The place I recently re-discovered Woody’s quote was in the regular Newsletter I receive from my personal trainer.  I wouldn’t call myself a gym ‘junkie’ by any means and periodically, life gets so complicated that I just don’t show up.  But the interesting thing is that over time, despite some attendance lapses, the physical changes I want are happening … postural awareness, good bone density, a little more resilience, flexibility, muscle strength … fewer aches and discomforts and so on.

Showing up at the gym makes home exercise easier.  Showing up builds enthusiasm; it reminds me of why I’m going there and what I want from doing so.  It triggers alternatives like the mornings are too dark for walking right now but I can complete an extra sequence or two at home.   Showing up reminds me that being there is a special time just for me – the same as my time for ‘stillness’ each day and my regular singing lesson.  And even though on some occasions, I really have to ‘make’ myself go to the gym, I know I’ll always enjoy the experience and leave feeling great!

The effort of making ourselves do something is really part of discipline and whether we like it or not, discipline at some level is essential to success. If Woody didn’t show up on the film set nothing would happen – right?    Or our sporting heroes wouldn’t be collecting trophies or bringing home medals.  If we don’t show up at breakfast, then what might happen to the rest of the day?
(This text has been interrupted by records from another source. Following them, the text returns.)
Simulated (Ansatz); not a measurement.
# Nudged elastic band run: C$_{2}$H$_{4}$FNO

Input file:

And the discipline of showing up means other things, too.  Like maintaining some order in everyday life, keeping contact with our precious friendships and achieving the completion of tasks – even the less exciting ones like tidying cupboards.

Best of all, ‘showing up’ means that we are fully present to the energy that makes any event we participate in something of higher value.  This is a feature we are reminded of time and again by those people who attend Stillness sessions regularly: ‘my meditation is so much better when I come here … the calm in the room is palpable … it’s like coming home …’  These are comments we are really proud to hear and we welcome you all for maintenance visits because we always want to hear of your success and greater contentment.

Here at the Centre we often quote the discipline of ease which was Ainslie Meares’ way of describing the practice of Stillness Meditation. On this occasion I’d like to re-frame that idea as the discipline of success.  Because success, in whichever form it may take, always brings a chunk of happiness.  If you want success in achieving your hopes and dreams and personal freedom, remember to show up!